Redshift evolution of the hot intracluster gas metallicity in the C-EAGLE cluster simulations

TL;DR

This study uses high-resolution C-EAGLE simulations to analyze how the metallicity of hot intracluster gas evolves with redshift, especially in cluster outskirts, revealing early enrichment and complex core evolution driven by gas accretion.

Contribution

It provides new insights into the redshift evolution of cluster metallicity, highlighting the role of early enrichment and gas accretion in core metallicity changes, based on high-resolution simulations.

Findings

Metallicity in outskirts shows little evolution since z=2.

Fe abundance evolves at low redshift due to Type Ia supernovae.

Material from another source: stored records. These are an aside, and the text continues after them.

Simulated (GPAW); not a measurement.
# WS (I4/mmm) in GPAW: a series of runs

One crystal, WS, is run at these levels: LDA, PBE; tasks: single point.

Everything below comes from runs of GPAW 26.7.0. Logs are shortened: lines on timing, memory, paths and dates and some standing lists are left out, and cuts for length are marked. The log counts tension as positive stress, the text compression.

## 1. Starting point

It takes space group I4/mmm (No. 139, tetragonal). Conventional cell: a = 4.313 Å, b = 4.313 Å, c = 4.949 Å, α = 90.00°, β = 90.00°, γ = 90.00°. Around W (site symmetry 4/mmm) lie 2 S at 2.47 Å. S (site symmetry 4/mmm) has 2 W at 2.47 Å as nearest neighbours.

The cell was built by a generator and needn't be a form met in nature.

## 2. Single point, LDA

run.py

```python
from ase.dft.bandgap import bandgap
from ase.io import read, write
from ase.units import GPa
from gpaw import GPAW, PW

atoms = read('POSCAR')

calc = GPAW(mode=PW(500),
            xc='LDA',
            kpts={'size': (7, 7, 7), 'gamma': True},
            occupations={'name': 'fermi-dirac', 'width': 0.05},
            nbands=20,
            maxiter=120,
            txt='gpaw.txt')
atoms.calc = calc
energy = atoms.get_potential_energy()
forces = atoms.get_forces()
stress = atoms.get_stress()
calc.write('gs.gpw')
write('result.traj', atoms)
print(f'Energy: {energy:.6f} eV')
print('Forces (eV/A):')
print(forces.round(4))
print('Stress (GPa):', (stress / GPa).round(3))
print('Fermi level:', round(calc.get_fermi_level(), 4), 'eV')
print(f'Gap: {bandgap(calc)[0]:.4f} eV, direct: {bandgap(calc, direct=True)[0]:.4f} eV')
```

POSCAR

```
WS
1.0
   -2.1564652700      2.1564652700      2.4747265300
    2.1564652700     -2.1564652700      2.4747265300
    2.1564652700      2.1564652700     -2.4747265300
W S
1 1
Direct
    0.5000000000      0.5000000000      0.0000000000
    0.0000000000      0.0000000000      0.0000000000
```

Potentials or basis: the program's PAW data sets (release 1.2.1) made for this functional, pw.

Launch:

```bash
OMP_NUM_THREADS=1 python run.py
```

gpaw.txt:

Core metallicity evolution driven by accretion of low-metallicity gas.

Abstract

The abundance and distribution of metals in galaxy clusters contains valuable information about their chemical history and evolution. By looking at how metallicity evolves with redshift, it is possible to constrain the different metal production channels. We use the C-EAGLE clusters, a sample of 30 high resolution ($m_{gas} \simeq 1.8\times 10^{6}$ M$_{\odot}$) cluster zoom simulations, to investigate the redshift evolution of metallicity, with particular focus on the cluster outskirts. The early enrichment model, in which the majority of metals are produced in the core of cluster progenitors at high redshift, suggests that metals in cluster outskirts have not significantly evolved since $z=2$. With the C-EAGLE sample, we find reasonable agreement with the early enrichment model as there is very little scatter in the metallicity abundance at large radius across the whole sample, out to at least $z=2$. The exception is Fe for which the radial dependence of metallicity was found to evolve at low redshift as a result of being mainly produced by Type Ia supernovae, which are more likely to be formed at later times than core-collapse supernovae. We also found considerable redshift evolution of metal abundances in the cores of the C-EAGLE clusters which has not been seen in other simulations or observation based metallicity studies. Since we find this evolution to be driven by accretion of low metallicity gas, it suggests that the interaction between outflowing, AGN heated material and the surrounding gas is important for determining the core abundances in clusters.